In case it is helpful for you or others with similar questions, I'll try to illustrate why it's concerning to have $q<1$. The purpose of these spend models is to understand observed spend per transaction with the goal of predicting future spend per transaction at the individual level. The use of a gamma distribution was first proposed by Colombo and Jiang (1999) and was motivated by the observation that if transactions are distributed normal, then 1) it is not bounded below by $0$ for any choice of mean and variance parameters, and 2) you get symmetric spend distributions, when the observed data consistently appears to be right skewed.

Following the paper you refer to, a customer with $x$ transactions values $z_1,\dots,z_x$ is modeled such that $z_i \sim \text{Gamma}(p,\nu),$ and we allow for heterogeneity across customers by also having that $\nu \sim \text{Gamma}(q,\gamma)$. A key observation is that conditional on $p$ and $\nu$, a customer's mean transaction value $\delta$ is $\delta = p/\nu$. Now $\nu$ varies across customers, so you may want to know what the mean transaction value $\delta$ is across all individuals. Denote this random variable $D$. It can be shown that $$E[D|p,q,\gamma] = \frac{p\gamma}{q-1}$$

which says that the mean transaction value for customers is $\frac{p\gamma}{q-1}$ (showing this is a bit involved, but the way to do it is to derive the distribution and show it is an inverse-gamma distribution with specific parameters and find the expected value given that). In any gamma distribution, the parameters are strictly positive, so $p>0,\gamma >0$, so if you have $q<1$, then it must be that the expected transaction value across individuals is negative.

This should be pause for concern: why is the expected transaction value negative? You can try to validate this by thinking of compensating individuals for each transaction, but this is quite odd and there are other models if this is the kind of situation you are dealing with, and so the fact that your model finds $q<1$ should immediately raise some serious concerns for this reason alone.

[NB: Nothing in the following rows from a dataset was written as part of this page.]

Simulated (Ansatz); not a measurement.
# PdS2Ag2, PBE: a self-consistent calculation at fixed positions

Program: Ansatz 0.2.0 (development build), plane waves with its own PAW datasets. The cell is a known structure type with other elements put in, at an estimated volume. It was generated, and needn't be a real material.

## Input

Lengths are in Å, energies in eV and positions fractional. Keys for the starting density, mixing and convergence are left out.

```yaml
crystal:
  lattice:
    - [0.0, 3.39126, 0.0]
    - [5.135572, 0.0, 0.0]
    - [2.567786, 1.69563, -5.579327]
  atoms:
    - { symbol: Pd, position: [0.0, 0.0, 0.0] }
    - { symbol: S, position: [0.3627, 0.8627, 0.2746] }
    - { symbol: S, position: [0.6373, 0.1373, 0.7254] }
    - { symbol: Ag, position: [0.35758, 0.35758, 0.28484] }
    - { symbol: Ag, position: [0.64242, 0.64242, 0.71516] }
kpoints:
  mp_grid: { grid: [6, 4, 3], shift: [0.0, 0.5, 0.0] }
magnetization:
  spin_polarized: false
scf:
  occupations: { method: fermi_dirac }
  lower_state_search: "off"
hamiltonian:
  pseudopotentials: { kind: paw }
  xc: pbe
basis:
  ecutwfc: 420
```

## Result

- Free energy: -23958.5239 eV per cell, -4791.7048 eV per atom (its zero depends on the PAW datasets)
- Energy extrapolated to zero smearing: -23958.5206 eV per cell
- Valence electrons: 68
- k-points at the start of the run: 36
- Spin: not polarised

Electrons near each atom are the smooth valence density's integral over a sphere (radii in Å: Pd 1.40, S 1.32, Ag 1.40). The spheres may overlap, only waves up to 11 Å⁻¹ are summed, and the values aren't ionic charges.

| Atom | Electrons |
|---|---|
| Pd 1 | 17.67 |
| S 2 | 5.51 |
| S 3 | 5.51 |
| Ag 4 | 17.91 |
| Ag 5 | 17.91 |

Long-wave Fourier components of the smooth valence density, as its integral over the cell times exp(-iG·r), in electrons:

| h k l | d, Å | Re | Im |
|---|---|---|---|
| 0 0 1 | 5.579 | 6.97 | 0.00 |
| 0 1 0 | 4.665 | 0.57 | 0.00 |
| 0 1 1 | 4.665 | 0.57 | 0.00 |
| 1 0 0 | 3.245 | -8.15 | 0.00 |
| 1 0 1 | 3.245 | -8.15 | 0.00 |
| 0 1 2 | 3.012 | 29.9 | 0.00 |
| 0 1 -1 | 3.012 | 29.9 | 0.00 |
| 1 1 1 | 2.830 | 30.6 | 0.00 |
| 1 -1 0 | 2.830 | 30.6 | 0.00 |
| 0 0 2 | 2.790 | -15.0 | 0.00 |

As a final point, I think it's nice to better understand

$$ \begin{align} \mathbb{E}(M\mid p, q, \gamma, m_x, x) & = \frac{(\gamma + m_xx)p}{px+q-1}\\ & = \bigg(\frac{q-1}{px+q-1}\bigg)\frac{\gamma p}{q-1}+\bigg(\frac{px}{px+q-1}\bigg)m_x\\ \end{align} $$

as noting that it is simply the weighted average of the population mean transaction value $E[D|p,q,\gamma] = \frac{p\gamma}{q-1}$ and the observed average transaction value $m_x = \frac{1}{x}\sum_{i=1}^x z_i$ of a given customer, and the weightings can be fully understood from a bayesian framework as having a prior (the mean average transaction value), and the weight you place on it goes down as you observe more data $x$ on an given individual!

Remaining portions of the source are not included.